For example, I found a gem last week online at The Redwood Falls Gazette, a twice-a-week newspaper published in Redwood County in southwestern Minnesota. It’s the newspaper I grew up reading.

The Redwood Falls Gazette editor Troy Krause, right, interviews Todd Bol, co-founder of the Little Free Library in Vesta in early July. Bol gave a LFL to my hometown and installed it at the Vesta Cafe.

In the “Backward Glance” section of the newspaper, under 1987—25 years ago, this tidbit of information was published:

In the listings of the Redwood County 4-H county fair champions, Troy Krause of the Loyal Scotties was overall grand champion in flower gardens, while Kelly Zwaschka of the Vesta Vikings won champion child development.

(Note: Troy is editor of the Redwood Gazette, while wife Kelly gave birth to their seventh child, Gideon, this week. Congrats from the Gazette staff!)

How’s that for a birth announcement? Obviously Kelly’s interest in child development, even as a 4-Her, was a clear indicator of her future. As for Todd, I believe flower gardening could be connected to creativity/writing.

You’ll also find a brief about a game warden, shot through the head in 1937 by another game warden who mistook him for a bear. That’s listed in the 50 years ago section of “Backward Glances.” So, yes, apparently Merle Shields survived the incident as he was celebrating his 20th year as a Redwood County game warden in 1962. (BTW, since writing this post, I discovered that The Gazette has upgraded its website and the “Backward Glance” I reference here cannot be found, or I couldn’t find it.)

The third piece of interest was published in last week’s The Gaylord Hub, where I worked for two years as a news reporter and photographer right out of college. Avery Grochow, past president of The Gaylord Chamber of Commerce, penned a letter to the editor which I am certain is the current coffee shop talk of Gaylord.

I’ll summarize parts of his lengthy, six-paragraph letter and quote directly when needed. Grochow begins:

We, as the chamber board, are constantly trying to do our best for our community and are constantly being criticized by some for our decisions.

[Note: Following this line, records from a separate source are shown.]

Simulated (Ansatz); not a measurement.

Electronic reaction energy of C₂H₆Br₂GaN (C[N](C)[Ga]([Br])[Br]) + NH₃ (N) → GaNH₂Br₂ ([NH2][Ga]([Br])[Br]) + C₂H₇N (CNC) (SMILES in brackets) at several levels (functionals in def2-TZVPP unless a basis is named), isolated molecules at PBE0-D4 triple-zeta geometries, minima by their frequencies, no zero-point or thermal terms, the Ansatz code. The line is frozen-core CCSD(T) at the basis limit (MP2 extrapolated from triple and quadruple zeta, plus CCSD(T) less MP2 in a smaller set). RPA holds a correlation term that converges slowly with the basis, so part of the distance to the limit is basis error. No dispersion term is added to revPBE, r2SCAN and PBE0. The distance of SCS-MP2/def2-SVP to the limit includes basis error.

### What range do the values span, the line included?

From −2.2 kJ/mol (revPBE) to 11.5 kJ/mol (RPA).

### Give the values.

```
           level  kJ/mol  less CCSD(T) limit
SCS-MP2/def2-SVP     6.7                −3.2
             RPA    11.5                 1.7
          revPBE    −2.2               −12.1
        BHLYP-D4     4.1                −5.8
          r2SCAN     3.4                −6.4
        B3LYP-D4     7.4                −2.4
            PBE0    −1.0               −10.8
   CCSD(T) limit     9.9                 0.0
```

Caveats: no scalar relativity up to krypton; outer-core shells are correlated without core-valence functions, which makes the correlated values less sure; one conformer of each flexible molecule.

Apparently locals were grumbling about the food—who supplied it and how it tasted—at the community’s annual Eggstravaganza summer festival. New volunteers, replaced Dewey (whoever that is; my words here, not Avery’s), who “wanted a year off from all the arguments.” They stepped up and worked through a new bidding process for the supplies, awarding the bid to the lowest bidder.

Grochow continues:

We have had comments both ways about the supplying of hamburger. Some have criticized us in the past because the hamburger was too spicy, that they would rather have plain burgers, and we are now being criticized that we are having plain burgers and not spiced burgers.

No matter what we do as volunteers and directors for the Chamber, we can’t please everyone…We did what we thought was fair to everyone by taking bids on everything and stand by our decision.

Now, just imagine how difficult it must have been for Grochow to write this letter. Not an easy thing to do when you live in a small town like Gaylord where everyone’s lives are intertwined.

I give Grochow credit for having the guts to publicly voice his opinion in print. He doesn’t just vent, though. He offers a solution. And therein lies the point best taken by those who read his letter.

…if anyone has better ideas for us, we still are short of directors and could use all the help we can get to make our Chamber even more successful. We also have openings on the board so you can be part of the decision making, instead of just always making bad comments because you don’t like what we did. Remember, we, as the Chamber Board of Directors, are just volunteers trying to make Gaylord a better place to live and hopefully to have a great celebration.

Those closing remarks are words we could all heed because I expect you, like me, are guilty of occasional grumbling and complaining.